LaHood and pay-to-play corruption

Public Citizen recently published a press release calling for Transportation Secretary Ray LaHood to end the Federal Highway Administration’s (FHWA) practice of withholding funding from states seeking to curb corruption by enacting “pay-to-play” reforms. There are pay-to-play laws in several states (CT, IL, NJ, CO, SC, OH, KY, WV, OH) which could absurdly jeopardize their receipt of federal transportation funding - including stimulus money.

What Is a “Pay-to-Play” Contract?

‘Pay-to-play’ scenarios occur when businesses and potential contractors offer campaign contributions to public officials with the specific intention of gaining lucrative government contracts in the future. These self-interested contributions not only fuel the negative image of government contracts as widely corrupt, but actively create the real possibility that contracts will be awarded based on campaign contributions rather than professional merit.

What Can We Do?

States must be allowed to curb corruption by passing tough laws ending pay-to-play politics. The federal government should have no policy that undermines those efforts.
LaHood has an opportunity to do this. By proactively creating a formal new policy preventing administrators from withholding federal funding from states combating corruption in contracts, LaHood can rescind these Bush Administration practices and send a strong, positive message to other states that are considering enacting pay-to-play laws of their own.

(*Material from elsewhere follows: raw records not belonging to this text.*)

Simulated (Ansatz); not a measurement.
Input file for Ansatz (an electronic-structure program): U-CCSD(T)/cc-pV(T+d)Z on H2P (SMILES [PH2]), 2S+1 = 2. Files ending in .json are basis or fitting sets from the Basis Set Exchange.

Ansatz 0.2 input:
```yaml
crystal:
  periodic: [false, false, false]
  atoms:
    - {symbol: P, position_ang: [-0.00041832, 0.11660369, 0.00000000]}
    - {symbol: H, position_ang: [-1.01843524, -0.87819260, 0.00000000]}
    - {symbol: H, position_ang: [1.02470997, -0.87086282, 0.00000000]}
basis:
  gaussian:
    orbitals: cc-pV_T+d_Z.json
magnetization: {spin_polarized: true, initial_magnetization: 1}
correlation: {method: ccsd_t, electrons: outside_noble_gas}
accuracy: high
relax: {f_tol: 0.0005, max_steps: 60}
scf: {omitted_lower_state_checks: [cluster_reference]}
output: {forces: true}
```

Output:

With $45 billion allocated to transportation projects in the recently signed stimulus package, LaHood must formalize new policy in order to allow states to reform pay-to-play corruption. Help us convince LaHood to take this sensible action.

Public Citizen is happy to connect you with more information - feel free to email any time:

Kyle Stone
Online Organizer, Public Citizen
kstone@citizen.org

[Thank you to Kyle for bringing this to our attention]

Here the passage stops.